Publisher: Telltale Games
Developer: Telltale Games
System requirements: Windows XP/Vista/Win 7, 1.8 GHz Pentium IV or equivalent CPU, 2 GB RAM, 256 MB graphics card, DirectX 9.0c, sound card
ESRB rating: Teen
Release date: Available now
If there’s anyone who should know that messing around with past events is a bad thing, it should certainly be Marty McFly. The Hill Valley teenager has had his present upended multiple times because of his excursions to the past with his friend, eccentric scientist Emmett “Doc” Brown. But in Back to the Future: Citizen Brown, the third episode in developer Telltale’s series based on the classic Back to the Future feature film, Marty instead must escape from his new present to restore his old one.
Marty returns to 1986 after successfully completing his mission in 1931 to make sure that Hill Valley crime lord Kid Tannen is arrested and sent to jail. But his arrival back in his own time is anything but smooth. After crashing the DeLorean/time machine into a roadside billboard, he encounters a Hill Valley surrounded by a brick wall and ruled by Citizen Brown, aka his good friend Emmett. Brown has turned Hill Valley into an Orwellian nightmare, outlawing alcohol, chewing gum, public displays of affection, and dogs, among other things. He has also instituted a mind-control program that makes residents physically sick if they break any of his rules. Marty has to find a way to get an audience with Citizen Brown and try to make him see the error of his ways, since only Brown has the knowledge to fix the wrecked DeLorean so that Marty can once again go back and repair the timeline.
It appears that Telltale has stepped up their game in the graphics department with this new episode. The gameworld seems more colorful than before, and facial features are much more detailed; even the characters’ lip movements are more closely matching the dialogue, although they still have much more work to do. And one of my pet peeves, typos in the subtitles, has been greatly improved; I only spotted one misspelling this time (someone at Telltale must’ve discovered the spell-checker button). But there are still some glitches here and there. I spotted a cart moving along the street with no driver. Character movements are still much too wooden. Marty would run a half a block up the street every time you failed to complete a certain puzzle, forcing you to walk him all the way back to give it another try. And you still can’t freely wander around the neighborhood, even though one of the first tasks you get is to explore the town. But there was one major problem that is rare in modern games. We reviewers frequently bemoan the habit of developers sacrificing story for gameplay. But in Citizen Brown, you have just the opposite. You spend much more time talking than you spend doing. I didn’t actually put a clock to it, but it seems that you spend far more of the game’s 3½-hour running time participating in conversations than you do solving puzzles to advance the story. Many discussions have at least one, maybe even two layers of dialogue choices to read. Only in the game’s final scene do you get anything close to drama in which you directly participate.

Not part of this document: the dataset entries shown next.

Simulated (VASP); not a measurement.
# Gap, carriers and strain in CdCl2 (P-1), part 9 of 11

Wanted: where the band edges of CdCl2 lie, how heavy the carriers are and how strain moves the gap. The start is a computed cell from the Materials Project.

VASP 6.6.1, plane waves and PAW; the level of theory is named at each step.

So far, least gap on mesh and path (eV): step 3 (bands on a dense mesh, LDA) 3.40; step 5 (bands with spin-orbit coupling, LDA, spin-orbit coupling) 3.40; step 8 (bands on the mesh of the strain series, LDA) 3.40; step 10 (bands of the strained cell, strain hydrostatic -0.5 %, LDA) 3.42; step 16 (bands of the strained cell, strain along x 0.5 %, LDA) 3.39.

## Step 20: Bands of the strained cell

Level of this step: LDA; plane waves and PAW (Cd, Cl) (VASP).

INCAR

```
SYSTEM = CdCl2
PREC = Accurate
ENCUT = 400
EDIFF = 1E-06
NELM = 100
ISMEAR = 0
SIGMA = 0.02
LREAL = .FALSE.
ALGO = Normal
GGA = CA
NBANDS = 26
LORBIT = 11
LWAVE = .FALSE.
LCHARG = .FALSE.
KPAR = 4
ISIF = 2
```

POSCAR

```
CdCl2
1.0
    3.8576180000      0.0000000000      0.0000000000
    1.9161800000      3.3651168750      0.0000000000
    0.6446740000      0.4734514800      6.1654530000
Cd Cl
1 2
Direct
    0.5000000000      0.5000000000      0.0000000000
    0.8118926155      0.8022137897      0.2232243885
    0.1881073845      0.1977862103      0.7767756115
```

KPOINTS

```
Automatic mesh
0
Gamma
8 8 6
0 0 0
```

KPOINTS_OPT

I’m still waiting for the Back to the Future series to find the forward momentum that Telltale’s other episodic series had found long before Episode 3. So far we’ve been back and forth from past to present several times, and there still doesn’t seem to be an obvious destination in sight. As nice as it is to be back in touch with these characters after 25 years, we need to know that there’s a method behind all of this madness. There are two more episodes to go, so I suppose we’ll find out soon enough.